Athens, GA – Clarke County – The Joseph Henry Lumpkin House was originally built in the 1830s. This antebellum beauty served as home to Joseph Henry Lumpkin, the first Chief Justice of the Georgia Supreme Court.  Over the years it’s been expanded, changed the street it faces, and moved several hundred feet.

Joseph Henry Lumpkin House, July 2018

Originally built in the 1830s, Judge Lumpkin bought the house in 1842.  He altered and renovated this house – nearly doubling the size of the house, and the front of the house was changed from facing west to south.  It sat about 400 feet back from Prince Avenue.

Joseph Henry Lumpkin (from New Georgia Encyclopedia)

The First Chief Justice of the Georgia Supreme Court

Joseph Henry Lumpkin became Chief Justice of the Georgia Supreme Court when it was formed in 1842.  He held this position until his death in 1867.  A proponent of education, he cofounded the UGA School of Law in 1859, which was named after him at that time.

1940 Photograph (Historic American Buildings Survey)

Some years after Lumpkin passed away, the house took on a new life as Madame Sosnowski’s Female Institute.  Sophie Sosnowski (1809-1899) – born in Germany to a wealthy family, and a widow by the 1860s – established the school along with her daughters.  It was well known for it’s instruction in German, French, and music.  The school closed soon after Madame Sowsnowki’s death.

Around 1906, the house moved – literally.  It was rolled forward several hundred feet and is much closer to Prince Avenue as a result.

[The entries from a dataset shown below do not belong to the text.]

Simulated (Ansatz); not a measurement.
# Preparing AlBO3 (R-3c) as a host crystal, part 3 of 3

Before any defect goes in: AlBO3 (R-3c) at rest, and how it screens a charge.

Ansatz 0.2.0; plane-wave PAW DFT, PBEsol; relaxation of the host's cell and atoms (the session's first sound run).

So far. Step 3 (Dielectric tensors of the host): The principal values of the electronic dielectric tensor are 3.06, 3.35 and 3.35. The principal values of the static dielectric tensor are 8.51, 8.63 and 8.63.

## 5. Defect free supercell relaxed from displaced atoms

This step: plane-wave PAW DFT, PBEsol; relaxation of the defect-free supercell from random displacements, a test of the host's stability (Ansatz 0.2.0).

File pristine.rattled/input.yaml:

Later the home served for several decades as the home of the Athens Women’s Club.

The house is listed on the National Register of Historic Places, and the photos below from 1975 give a sense of the home.  This photo of the rear of the house shows how the house grew and evolved after Lumpkin added the “front” to the house.

Rear of House NRHP Photo, 1975

The parlor of the house.

Parlor, Lumpkin House – NRHP Photo, 1975

Street view of house in 1975 – and its next door neighbor, which today serves as offices for Flagpole magazine.

Lumpkin House, and Sorrells House to right (built 1907)

Really interesting house, and how much it evolved over the years!  Thanks so much for reading the blog, I appreciate it!